In the third, the whole judicial branch seems willing to set aside common sense and prudence in order to proceed according to categories. The categories have words that sound very bad, but are very general and include other things that are not the exemplary examples. Words like “drug offence,” “weapons violation,” “mental disorder,” and “sex offense” are used rhetorically this way. Then, like a politician who believes his own rhetoric, the law begins to proceed as though it were snowed by the words. The legislature too seems unwilling to correct the circumstance by making the right distinctions. What if they freed the dumpster-pissers and were thought to be soft on sex offenders? People have so far been unable to sue for the destruction of their lives that have resulted from relatively petty offenses. Incidentally, I am not on the list, but I would like to sue someone when I am followed about the city or the grocery store, and especially if I am ever interfered with. I have one story of the day my car was in the shop, a few years ago, and I walked from the auto shop through the park to the restaurant in South Lyon, Michigan. I watched a bit of a baseball game at the park, then went to study in the restaurant, as we used to do in the old days.  A very strange scene occurred at the restaurant, a scene that seems to have been arranged for me. A rather obvious pedophile type was speaking to an adolescent boy who was to do some work at the man’s house. The boy’s mother was working as a waitress at the restaurant, and so I told her that the arrangement did not look right, as I have seen such things before. But that is what I mean by being interfered with, if such a scene were staged. I went back to the park. I had a briefcase of books to study, and did some reading with a police car watching right nearby. I just don’t go to the park or walking around the city much anymore.

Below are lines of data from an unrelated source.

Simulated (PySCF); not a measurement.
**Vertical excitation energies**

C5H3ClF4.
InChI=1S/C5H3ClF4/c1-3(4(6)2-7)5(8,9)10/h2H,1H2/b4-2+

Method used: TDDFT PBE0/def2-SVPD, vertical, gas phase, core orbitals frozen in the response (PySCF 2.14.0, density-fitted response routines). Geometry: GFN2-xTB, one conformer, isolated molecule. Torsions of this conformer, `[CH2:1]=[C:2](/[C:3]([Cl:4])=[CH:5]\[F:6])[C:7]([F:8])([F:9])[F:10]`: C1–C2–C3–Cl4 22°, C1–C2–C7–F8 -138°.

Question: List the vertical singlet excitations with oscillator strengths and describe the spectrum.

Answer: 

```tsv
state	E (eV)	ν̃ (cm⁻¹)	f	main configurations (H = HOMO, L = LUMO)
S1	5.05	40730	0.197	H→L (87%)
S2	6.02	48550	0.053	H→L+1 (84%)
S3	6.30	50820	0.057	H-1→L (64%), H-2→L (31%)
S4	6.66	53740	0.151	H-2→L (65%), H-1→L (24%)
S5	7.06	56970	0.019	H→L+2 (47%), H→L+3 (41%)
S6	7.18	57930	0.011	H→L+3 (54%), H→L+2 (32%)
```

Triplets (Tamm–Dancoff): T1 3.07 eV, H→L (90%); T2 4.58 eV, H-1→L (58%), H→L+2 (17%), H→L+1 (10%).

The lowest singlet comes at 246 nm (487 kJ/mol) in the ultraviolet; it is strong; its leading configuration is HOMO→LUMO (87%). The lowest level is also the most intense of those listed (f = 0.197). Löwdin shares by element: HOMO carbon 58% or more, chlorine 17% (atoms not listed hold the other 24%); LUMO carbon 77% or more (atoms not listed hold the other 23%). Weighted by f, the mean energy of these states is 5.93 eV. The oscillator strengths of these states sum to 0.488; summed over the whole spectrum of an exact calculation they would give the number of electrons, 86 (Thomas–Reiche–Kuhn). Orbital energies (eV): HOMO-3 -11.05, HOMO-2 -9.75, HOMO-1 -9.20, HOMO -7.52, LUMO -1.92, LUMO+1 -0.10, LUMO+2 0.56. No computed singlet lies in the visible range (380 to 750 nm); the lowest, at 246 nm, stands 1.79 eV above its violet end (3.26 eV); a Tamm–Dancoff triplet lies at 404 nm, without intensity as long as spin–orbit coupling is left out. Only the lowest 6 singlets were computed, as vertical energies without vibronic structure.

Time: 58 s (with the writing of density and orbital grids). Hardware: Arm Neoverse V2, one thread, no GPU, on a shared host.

 Two additional thoughts: In the Eaton County case, the kid may have been thinking of the gang initiation where drivers flashing their bright lights would be attacked. All he could see was the flashlight, and he asked to see a badge number. This is a difficult case to analyze, but it leads to the second thought: when an officer exceeds the authority of their office, do they not become in law a citizen like every other? That is, they do not have authority to punish, but to arrest. When they exceed their authority and punish, do they not then become subject to the laws, for example against assault and such? That is a  point or question of legal theory.

And, as I had occasion to teach a four year old the other day, arrest means stop!